All of lore.kernel.org
 help / color / mirror / Atom feed
From: marcandre.lureau@redhat.com
To: linux-mm@kvack.org
Cc: hughd@google.com, nyc@holomorphy.com, mike.kravetz@oracle.com,
	"Marc-André Lureau" <marcandre.lureau@redhat.com>
Subject: [PATCH RFC] shmem: add hugetlbfs sealing
Date: Thu, 26 Oct 2017 15:20:52 +0200	[thread overview]
Message-ID: <20171026132052.28504-1-marcandre.lureau@redhat.com> (raw)

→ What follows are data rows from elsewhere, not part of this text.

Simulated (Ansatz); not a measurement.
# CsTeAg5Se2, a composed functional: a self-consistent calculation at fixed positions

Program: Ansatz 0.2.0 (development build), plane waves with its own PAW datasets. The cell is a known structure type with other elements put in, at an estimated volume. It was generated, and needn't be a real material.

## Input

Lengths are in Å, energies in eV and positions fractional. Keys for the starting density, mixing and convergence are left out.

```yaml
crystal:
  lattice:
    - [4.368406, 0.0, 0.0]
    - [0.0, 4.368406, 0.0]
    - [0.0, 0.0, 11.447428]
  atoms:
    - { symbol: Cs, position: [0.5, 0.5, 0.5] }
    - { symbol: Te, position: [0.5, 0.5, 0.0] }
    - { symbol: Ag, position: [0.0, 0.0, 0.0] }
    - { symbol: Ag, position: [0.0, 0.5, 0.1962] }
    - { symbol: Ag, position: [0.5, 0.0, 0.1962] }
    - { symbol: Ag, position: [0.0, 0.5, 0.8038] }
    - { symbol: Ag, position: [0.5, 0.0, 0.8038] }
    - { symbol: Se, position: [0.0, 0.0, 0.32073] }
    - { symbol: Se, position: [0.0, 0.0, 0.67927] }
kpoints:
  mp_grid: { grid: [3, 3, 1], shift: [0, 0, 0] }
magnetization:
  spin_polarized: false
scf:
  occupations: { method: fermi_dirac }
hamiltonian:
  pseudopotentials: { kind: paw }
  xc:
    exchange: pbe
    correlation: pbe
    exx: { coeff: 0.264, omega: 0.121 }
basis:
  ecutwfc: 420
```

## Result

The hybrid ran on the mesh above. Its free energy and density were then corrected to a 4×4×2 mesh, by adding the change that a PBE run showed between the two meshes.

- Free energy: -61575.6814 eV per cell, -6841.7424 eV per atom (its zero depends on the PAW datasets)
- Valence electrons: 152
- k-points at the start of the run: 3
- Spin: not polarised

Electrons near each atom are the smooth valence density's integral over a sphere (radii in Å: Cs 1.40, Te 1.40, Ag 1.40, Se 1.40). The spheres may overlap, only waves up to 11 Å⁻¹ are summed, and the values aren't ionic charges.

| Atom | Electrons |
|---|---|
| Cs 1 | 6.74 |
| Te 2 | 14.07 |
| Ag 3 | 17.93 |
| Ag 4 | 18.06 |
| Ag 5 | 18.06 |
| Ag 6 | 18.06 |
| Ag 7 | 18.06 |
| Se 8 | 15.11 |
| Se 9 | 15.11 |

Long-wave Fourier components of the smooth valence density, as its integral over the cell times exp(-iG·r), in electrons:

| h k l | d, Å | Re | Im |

From: Marc-AndrA(C) Lureau <marcandre.lureau@redhat.com>

Hi,

Recently, Mike Kravetz added hugetlbfs support to memfd. However, he
didn't need sealing support. One of the reasons to use memfd is to
have shared memory sealing when doing IPC. Qemu uses shared memory &
hugetables with vhost-user (used by dpdk). I am adding memfd support
in qemu, for convenience and security reasons. It would be great if
hugetlbfs had sealing support. I don't have much experience with
kernel & mm, but I came up with the following patch. It works with a
slightly modified memfd_test.c, enabling most tests again (only
pwrite() has to be skipped). I would like to have some early feedback
before I send a cleaned up series on the lkml.

Thanks!

Signed-off-by: Marc-AndrA(C) Lureau <marcandre.lureau@redhat.com>
---
 fs/hugetlbfs/inode.c     | 36 ++++++++++++++++++++++++----------
 include/linux/hugetlb.h  | 11 +++++++++++
 include/linux/shmem_fs.h |  2 --
 mm/shmem.c               | 51 +++++++++++++++++++++++++-----------------------
 4 files changed, 64 insertions(+), 36 deletions(-)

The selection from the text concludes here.